These unfolding developments targeting the 45th president lead to consideration whether he could become president again and occupy the White House if any of those conditions occur and, perchance, he ends up in the Big House.

The answer is decidedly “yes,” he can still run, be elected, and even win under the latter — and latest —circumstances. But he might have to exercise his duties from a different abode, a penitentiary.

The topic of the presidency and prison has been addressed in a number of forums recently and historians, scholars, and others of all political and ideological ilks almost uniformly reaching that same conclusion.

But recognition that criminal charges, convictions, even imprisonment would not bar him from becoming president, even if he is behind bars rather than the fence surrounding the White House, has overlooked or minimized the nexus to Florida where more than a century ago an imprisoned candidate staged a vigorous campaign for the presidency with a credible showing in this state.

The Constitution in Article II, Section 1 sets three qualifications for president:  35 years of age; natural born citizen, and 14 years residence in this country. The former president satisfies all of these requirements.

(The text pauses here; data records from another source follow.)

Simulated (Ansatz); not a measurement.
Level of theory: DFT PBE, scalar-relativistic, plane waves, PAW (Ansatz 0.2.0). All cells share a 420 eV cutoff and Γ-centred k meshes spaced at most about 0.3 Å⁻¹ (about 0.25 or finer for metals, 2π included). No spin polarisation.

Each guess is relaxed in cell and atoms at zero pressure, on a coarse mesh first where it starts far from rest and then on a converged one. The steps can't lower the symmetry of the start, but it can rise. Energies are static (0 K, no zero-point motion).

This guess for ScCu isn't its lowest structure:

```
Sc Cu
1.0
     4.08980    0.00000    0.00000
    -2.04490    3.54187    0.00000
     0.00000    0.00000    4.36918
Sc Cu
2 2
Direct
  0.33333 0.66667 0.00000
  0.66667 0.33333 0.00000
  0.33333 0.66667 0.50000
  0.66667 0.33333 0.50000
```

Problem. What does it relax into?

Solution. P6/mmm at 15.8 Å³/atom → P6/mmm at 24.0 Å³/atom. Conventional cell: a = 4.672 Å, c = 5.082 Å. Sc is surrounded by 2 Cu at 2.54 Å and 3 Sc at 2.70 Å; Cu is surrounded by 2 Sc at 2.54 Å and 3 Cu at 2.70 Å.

These conditions are exclusive.  The courts have held that imposing additional requirements outside of those prescribed in the Constitution is impermissible. More than three years ago, California enacted a law requiring that candidates appearing on a presidential primary ballot have disclosed their tax returns. Then-President Trump had not, and still hasn’t, which would have eliminated him from being on the presidential ballot in that state. It may not have mattered in the long run because he lost that state resoundingly anyway.

However, the California Supreme Court in a 2019 case entitled Patterson v. Padilla, ruled that the prohibition was unconstitutional and, therefore, the president was allowed on the ballot and won the primary, before being trounced by Joe Biden in the general election there.

The same rationale applied in a U. S. Supreme Court case 20 years earlier known as U.S. Term Limits, Inc. v. Thornton, in which the justices invalidated a state law establishing term limits for members of the House of Representatives. It reasoned that the constitutional requirements in Article I, § 2 are exclusive: 25 years of age, seven years citizenship, and an inhabitant of the state (but not necessarily the district) from which they are running. The requirements for the Senate in Article I, § 3 slightly differ: 30 years of age, nine years citizenship, and an inhabitant of the state.

Here in Florida, incidentally, state law requirements for elective legislative offices in Tallahassee are more limited  than in most states: 30 years of age, registered voter for seven years, 21 years old (even though the voting age is 18), resident in the state for two years and living in the district the candidate seeks to represent for the past two years.

Thus, charged with a crime, even a serious one, convicted, or imprisoned, cannot constitutionally disqualify the ex-president, or any other individual, for that matter, from running for president and serving in that office, although it might become a little bit awkward trying to run the country from a jail cell.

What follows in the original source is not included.